A length of the wall nearing completion. A radius edge has yet to be added at the top corner, but otherwise this section is about finished.

The inspiration for the stonework patterning being modelled is to be found within Birkenhead docks.

Canada Road’s recent appearance at Railex 2012 gave an opportunity for a few pictures. The dark satanic mills of the scenic break, as seen from the overbridge shown in this detail. These were scratchbuilt using mainly Slaters and Scalelink products.

One of the more unusual visiting wagons spotted during the weekend was B870077, a conversion of a Dia 1/250 10T Meat Van. The van has had the side ventilation grills removed after transfer to general traffic, and only the four end vents reveal its origins. The model is based on the Parkside 12T Plank-side Van kit, with end panels by Airfix.

A type which makes occasional visits to the sidings are the BR Class 52 ‘Western’ locomotives. Here is a cabside close-up of D1059 ‘Western Empire’ - perhaps making it hard to believe this is only to 4mm scale. The model is based on the Heljan product, with some enhanced detailing added.



With the use of a simple jig, the 138 window bars are shown being cut from 0.33mm nickel-silver wire (for the 46 doors).

Three bars are fitted to the door window and held in place with some blu-tac, whilst another jig is made to help locate the bars - made from plasticard with razor sawed slots.

With the jig holding the bars in place, a small amount of super glue is run around the ends of the bars where they make contact with the door edge..... wait a while and release the jig. I find that bottle tops are good disposable containers for super glue, conveniently propped up (with another blob of blu-tac underneath to pool the liquid and stop it sliding around the bench), and a cocktail stick or piece of fine wire to apply the glue - only another 40 doors to do!

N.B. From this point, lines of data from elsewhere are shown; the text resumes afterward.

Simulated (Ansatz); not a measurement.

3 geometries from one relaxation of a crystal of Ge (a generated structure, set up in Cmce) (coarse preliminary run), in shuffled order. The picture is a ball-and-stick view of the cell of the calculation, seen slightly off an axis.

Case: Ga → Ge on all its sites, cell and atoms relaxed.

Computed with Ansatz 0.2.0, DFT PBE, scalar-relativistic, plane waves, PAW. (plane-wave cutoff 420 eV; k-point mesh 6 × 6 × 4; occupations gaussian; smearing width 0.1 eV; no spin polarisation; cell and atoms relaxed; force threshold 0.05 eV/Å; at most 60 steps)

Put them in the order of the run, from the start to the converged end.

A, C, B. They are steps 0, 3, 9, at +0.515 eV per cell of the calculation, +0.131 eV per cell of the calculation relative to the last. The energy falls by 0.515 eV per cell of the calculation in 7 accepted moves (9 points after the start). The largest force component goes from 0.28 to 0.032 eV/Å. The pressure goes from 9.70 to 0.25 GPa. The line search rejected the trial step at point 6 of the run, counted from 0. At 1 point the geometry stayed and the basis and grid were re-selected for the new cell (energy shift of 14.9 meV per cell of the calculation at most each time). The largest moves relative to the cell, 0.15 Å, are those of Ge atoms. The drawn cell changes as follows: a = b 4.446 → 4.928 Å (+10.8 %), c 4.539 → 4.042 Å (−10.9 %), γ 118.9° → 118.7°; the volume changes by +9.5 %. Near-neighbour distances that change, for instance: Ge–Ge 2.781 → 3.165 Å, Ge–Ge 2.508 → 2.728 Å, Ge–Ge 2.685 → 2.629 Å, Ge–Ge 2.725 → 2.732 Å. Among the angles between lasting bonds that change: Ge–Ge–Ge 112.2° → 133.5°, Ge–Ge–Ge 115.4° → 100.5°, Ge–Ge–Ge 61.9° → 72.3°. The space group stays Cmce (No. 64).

Doors finished on one side, with the ends of the bars painted rail blue to hide any super glue residue and to strengthen the bond. At this stage various 57ft chassis were looked at for the DTBS (nearest) and the TS (centre). Although the Bachmann BG is good for the job it, would require extensive modifications for the body interface, and need door steps fabricating for the full length of the coach. The centre vehicle is sitting on a Bachmann suburban compartment coach chassis, and this seems the favourite choice as the body sits well and the steps are already in place.

Underside of shortened die-cast chassis with EM gauge trailing bogie fitted.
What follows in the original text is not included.